Car and Driver just inducted a 2026 Volvo XC90 B6 Ultra into its long-term test fleet for 40,000 miles. That alone tells you something. In a market drowning in electric SUV launches and flashy redesigns, one of the most respected outlets in automotive journalism chose to spend a year with a vehicle whose basic architecture dates back a decade.
The XC90 first arrived in 2015. It has been refreshed, massaged, and incrementally improved since then, but the bones are the same. Volvo knows it. Buyers know it. And yet the thing keeps selling, which is either a testament to how right they got it the first time or an indictment of how slowly Gothenburg moves.
This particular test car wears the B6 Ultra trim, which represents the top of the non-plug-in range. It rolls on mild-hybrid power, all-wheel drive, and a sticker that climbs well past $60,000. The interior is wrapped in Charcoal Ventilated Nappa Leather, and the cabin looks like a place where adults can sit without apology.
The center stack is dominated by an 11.2-inch touchscreen running Google’s built-in infotainment suite. Native Google Maps handles navigation, projecting turn-by-turn directions into the digital gauge cluster. The system is fast and responsive by all accounts.

Here’s the rub: Apple CarPlay and Android Auto still require a wired connection. In 2026. On a luxury SUV. Volvo has been dragging its feet on wireless smartphone integration for years, and the fact that it still hasn’t sorted this out on a flagship three-row is the kind of detail that separates Scandinavian stubbornness from Scandinavian design.
The crystal gear shifter remains one of the most polarizing elements in the cabin. Volvo calls it a celebration of Scandinavian craft. It looks like an ice cube that wandered off from a cocktail party. Whether you love it or merely tolerate it, it’s become an XC90 signature, along with the twist-to-start ignition knob that replaces a conventional push button.

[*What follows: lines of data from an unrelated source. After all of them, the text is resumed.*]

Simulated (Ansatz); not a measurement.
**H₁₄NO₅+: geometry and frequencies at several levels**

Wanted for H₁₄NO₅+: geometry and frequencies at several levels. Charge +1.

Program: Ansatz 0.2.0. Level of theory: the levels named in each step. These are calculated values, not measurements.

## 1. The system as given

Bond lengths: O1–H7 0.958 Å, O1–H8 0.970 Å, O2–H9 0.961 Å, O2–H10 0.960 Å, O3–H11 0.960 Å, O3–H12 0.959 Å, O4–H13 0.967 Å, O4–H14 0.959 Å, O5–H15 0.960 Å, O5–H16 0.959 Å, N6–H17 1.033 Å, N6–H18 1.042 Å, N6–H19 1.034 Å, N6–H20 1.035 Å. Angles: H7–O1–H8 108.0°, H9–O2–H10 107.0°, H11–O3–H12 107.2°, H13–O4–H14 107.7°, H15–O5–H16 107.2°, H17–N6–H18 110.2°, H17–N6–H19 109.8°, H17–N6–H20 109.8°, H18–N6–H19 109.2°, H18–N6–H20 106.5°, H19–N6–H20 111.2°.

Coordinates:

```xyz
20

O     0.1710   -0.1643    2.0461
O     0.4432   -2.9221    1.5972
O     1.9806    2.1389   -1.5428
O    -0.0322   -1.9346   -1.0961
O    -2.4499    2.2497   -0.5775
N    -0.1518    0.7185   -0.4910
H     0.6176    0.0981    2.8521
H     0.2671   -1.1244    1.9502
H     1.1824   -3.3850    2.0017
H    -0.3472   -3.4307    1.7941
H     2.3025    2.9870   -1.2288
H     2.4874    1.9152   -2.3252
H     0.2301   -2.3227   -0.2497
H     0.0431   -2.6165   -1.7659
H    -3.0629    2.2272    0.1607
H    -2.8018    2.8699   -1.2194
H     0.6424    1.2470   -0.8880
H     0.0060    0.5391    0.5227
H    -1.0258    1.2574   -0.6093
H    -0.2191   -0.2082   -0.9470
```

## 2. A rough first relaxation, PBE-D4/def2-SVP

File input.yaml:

The test car is configured as a seven-passenger with a second-row bench seat, though captain’s chairs are available for those who’d rather carry six in greater comfort. The leather seats are well-bolstered and supportive, a Volvo hallmark that has never really wavered even as the brand has chased electrification with the EX90.
That’s the tension running beneath this entire long-term test. Volvo desperately wants the world to pay attention to its electric future, the EX90, the EX30, the whole “electric by 2030” narrative that has since been quietly softened. But the XC90, powered by gasoline and a 48-volt mild-hybrid system, remains the vehicle that actually moves metal in American driveways. It’s the profit engine that funds the transformation.
Forty thousand miles will reveal whether this aging platform still holds together with the kind of integrity Volvo’s safety-first reputation demands. Long-term tests are where reputations get confirmed or quietly dismantled. Squeaks, electrical gremlins, warranty claims, none of that shows up on a press launch.
The XC90 has been living on borrowed time for years. Every product cycle, someone predicts it’s finally done. And every year, it comes back with another mild update and another wave of buyers who value restraint over reinvention. The next 40,000 miles will tell us whether that loyalty is earned or just habit.